We know we’re not going to make the Budget’s forecast surplus, don’t we?
The earlier-than-expected surplus was the big reveal of the Budget. It’s supposed to signal that National really are the better economic managers they say they are. But it’s a fabrication.
Getting to $2.6 billion in the blackby 2028-29 is only achieved by tweaking numbers: hyping how good the economy could possibly be over the next few years, claiming the money saved by cutting 8700 public servants that may or may not actually end up cut, sticking with that OBEGALX measure that makes everything look better.
It requires believing that the economy is better now than it was in December, when the books were last opened and the surplus was slated for 2030-31.
It requires forgetting that, in December, things were looking a lot better than they are now. The economic green shoots were finally there. Trump hadn’t yet started the Iran war. The oil price was still below $70 a barrel – a price the Treasury reckons we won’t see again for at least the next 18 months.
It’s not the end of the world. Budget documents always do this. Predicted surpluses should always be treated as having the same odds as winning Ray’s raffle down at the fishing club.
And what’s arguably more important than fantasy surpluses is the fact that Nicola Willis had the mettle to resist handouts. Especially commendable given it is election year.
There’s obviously money for the usual stuff that keeps hoovering up taxpayer funding: education, health, roads, Winston Peters. But otherwise, hardly anyone else got much.
That is appropriate for the times. We are still piling on the debt for at least the next two years. We have been warned we’re at risk of a credit rating downgrade. Our debt interest bill is still climbing. The cost of superannuation is still chunking more and more out of available spending.
It wouldn’t hurt if we got used to this lack of freebies. If the “lolly scramble” attitude died. It will be a while before New Zealand is flush enough to justify Budget handouts. The value of that spending is often poor. It’s often welfare dressed up as something else.
This was a good Budget for Willis. After three Budgets, it’s now obvious no one should waste their time hoping she’s the kind of Finance Minister prepared to make unpopular but necessary spending cuts.
Therefore, she should be judged by what she is capable of executing. That would be, at best, holding back growth in spending. And she has managed that as well as you can with the cost of super pressuring her finances so incredibly.
That cost is now eye-watering. It has gone up $1.8b in one year alone. It costs $10b more now than it did seven years ago. By 2030, it will be $30b.

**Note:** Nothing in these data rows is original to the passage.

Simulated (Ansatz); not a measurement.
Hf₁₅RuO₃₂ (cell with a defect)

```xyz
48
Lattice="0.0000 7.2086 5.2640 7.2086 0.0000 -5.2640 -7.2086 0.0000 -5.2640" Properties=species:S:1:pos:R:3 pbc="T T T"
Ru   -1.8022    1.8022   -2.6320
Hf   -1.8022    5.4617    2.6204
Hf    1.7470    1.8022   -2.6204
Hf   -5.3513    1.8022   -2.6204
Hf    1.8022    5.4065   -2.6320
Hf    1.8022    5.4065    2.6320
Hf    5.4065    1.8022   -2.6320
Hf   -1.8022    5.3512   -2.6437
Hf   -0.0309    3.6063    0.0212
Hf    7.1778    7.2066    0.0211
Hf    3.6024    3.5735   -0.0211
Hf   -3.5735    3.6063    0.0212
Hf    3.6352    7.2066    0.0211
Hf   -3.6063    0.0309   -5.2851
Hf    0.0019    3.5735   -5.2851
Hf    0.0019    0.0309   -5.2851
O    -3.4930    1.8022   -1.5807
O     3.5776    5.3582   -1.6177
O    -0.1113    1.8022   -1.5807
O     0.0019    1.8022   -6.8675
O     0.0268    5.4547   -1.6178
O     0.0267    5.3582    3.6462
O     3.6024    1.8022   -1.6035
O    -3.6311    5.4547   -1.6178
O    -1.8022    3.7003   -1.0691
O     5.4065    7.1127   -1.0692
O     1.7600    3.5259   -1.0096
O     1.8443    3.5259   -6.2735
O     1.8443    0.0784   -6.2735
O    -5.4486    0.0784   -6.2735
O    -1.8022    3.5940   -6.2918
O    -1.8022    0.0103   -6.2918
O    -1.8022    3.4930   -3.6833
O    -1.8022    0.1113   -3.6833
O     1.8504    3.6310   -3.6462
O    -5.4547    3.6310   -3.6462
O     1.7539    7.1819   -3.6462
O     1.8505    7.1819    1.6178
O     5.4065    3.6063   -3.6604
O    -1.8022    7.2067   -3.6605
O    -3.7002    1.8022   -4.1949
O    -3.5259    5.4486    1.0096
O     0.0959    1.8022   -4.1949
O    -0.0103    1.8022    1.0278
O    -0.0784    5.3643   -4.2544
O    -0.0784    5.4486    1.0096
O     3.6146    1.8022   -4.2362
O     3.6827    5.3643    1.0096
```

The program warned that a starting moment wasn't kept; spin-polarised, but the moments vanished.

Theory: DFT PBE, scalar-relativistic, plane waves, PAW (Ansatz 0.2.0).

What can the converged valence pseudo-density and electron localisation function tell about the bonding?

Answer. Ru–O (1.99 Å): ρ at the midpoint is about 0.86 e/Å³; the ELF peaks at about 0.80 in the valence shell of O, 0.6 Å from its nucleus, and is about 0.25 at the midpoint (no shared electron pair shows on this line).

It does feel like superannuation is becoming Willis’ get-out-of-jail-free card. Fixing that one big thing relieves her of the pressure to tidy up all the small wasteful spends littering the Government books.
They each save only millions at a time. One change to super saves billions. This is why she used this year’s Budget, which makes no changes to super, to keep bringing it up.
We’ve come to assume that changes to super don’t pay off until decades later. When Bill English announced his plans to raise the age to 67, he delayed the first move for 20 years. It doesn’t have to be like that. The Bolger Government raised the age from 60 to 61 within a year of announcing it. It was at 65 within 10 years. It can be done that quickly. It could save Willis’ post-election Budgets.
Heck, it might even make that surplus actually happen.